This patent grant is currently assigned to Armstrong World Industries. Invention is credited to Clifford M. Rosenau.
United States Patent |
4,356,641 |
Rosenau |
November 2, 1982 |
Kiln control system
Abstract
A lumber kiln is controlled by a digital computer which
periodically changes the wet bulb set point so that the rate of
change of moisture content is maintained approximately constant.

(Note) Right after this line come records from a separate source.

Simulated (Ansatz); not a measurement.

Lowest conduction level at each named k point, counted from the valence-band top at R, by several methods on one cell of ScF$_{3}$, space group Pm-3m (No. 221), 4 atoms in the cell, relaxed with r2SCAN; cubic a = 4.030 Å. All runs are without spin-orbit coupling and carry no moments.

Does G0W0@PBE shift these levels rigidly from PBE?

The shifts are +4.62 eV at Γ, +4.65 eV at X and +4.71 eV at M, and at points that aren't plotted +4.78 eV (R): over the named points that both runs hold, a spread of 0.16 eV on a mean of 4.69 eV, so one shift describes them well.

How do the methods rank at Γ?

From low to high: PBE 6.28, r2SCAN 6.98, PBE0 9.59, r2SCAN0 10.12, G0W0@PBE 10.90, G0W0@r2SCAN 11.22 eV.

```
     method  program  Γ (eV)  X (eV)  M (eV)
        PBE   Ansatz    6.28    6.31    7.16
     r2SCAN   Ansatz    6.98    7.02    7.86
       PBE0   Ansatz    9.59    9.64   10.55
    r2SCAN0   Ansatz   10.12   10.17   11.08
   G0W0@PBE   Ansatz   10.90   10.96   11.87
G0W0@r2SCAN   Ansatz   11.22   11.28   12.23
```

Reversible fans which circulate air through the lumber are
periodically reversed. When they are reversed, the signals from the
temperature sensors are reversed so that the temperature from the
sensor at the high pressure end of the circulating air path is
always used. A plurality of kilns may be controlled by the same
digital computer because the computer is insensitive to variations
in the operating parameters of the kilns.
Inventors: |
Rosenau; Clifford M. (Willow
Street, PA) |
Assignee: |
Armstrong World Industries
(Lancaster, PA)
|
Family
ID: |
22807520 |
Appl.
No.: |
06/216,557 |
Filed: |
December 15, 1980 |
Current U.S.
Class: |
34/537; 34/191;
700/274 |
Current CPC
Class: |
F26B
25/22 (20130101); F26B 21/026 (20130101) |
Current International
Class: |
F26B
21/02 (20060101); F26B 25/22 (20060101); F26B
021/08 () |
Field of
Search: |
;34/46,48,191,9.5,13.4,13.8,16.5,50,54 |
References Cited
[Referenced By]
U.S. Patent Documents
Primary Examiner: Schwartz; Larry I.
Attorney, Agent or Firm: Woodcock, Washburn, Kurtz,
Mackiewicz & Norris
Claims
What is claimed is:
1. In a kiln for drying lumber having temperature control means and
humidity control means each being responsive to applied control
signals, temperature sensors producing signals representing the dry
and wet bulb temperatures in said kiln, and a control system
comprising:
at least one moisture sensor embedded in said lumber; and
a digital computer having:
means responsive to the output of said moisture sensor for
producing a digital signal representing rate of change of moisture
content in said lumber;
means for comparing said signal representing rate of change with a
desired preset rate of change of moisture content;
means responsive to the aforesaid comparison for periodically
updating a wet bulb set point, so that said rate of change of
moisture content is maintained approximately constant;
means responsive to said wet bulb set point to produce said applied
control signals for said humidity control means; and
means responsive to said dry bulb set point to produce said applied
control signal for said temperature control means.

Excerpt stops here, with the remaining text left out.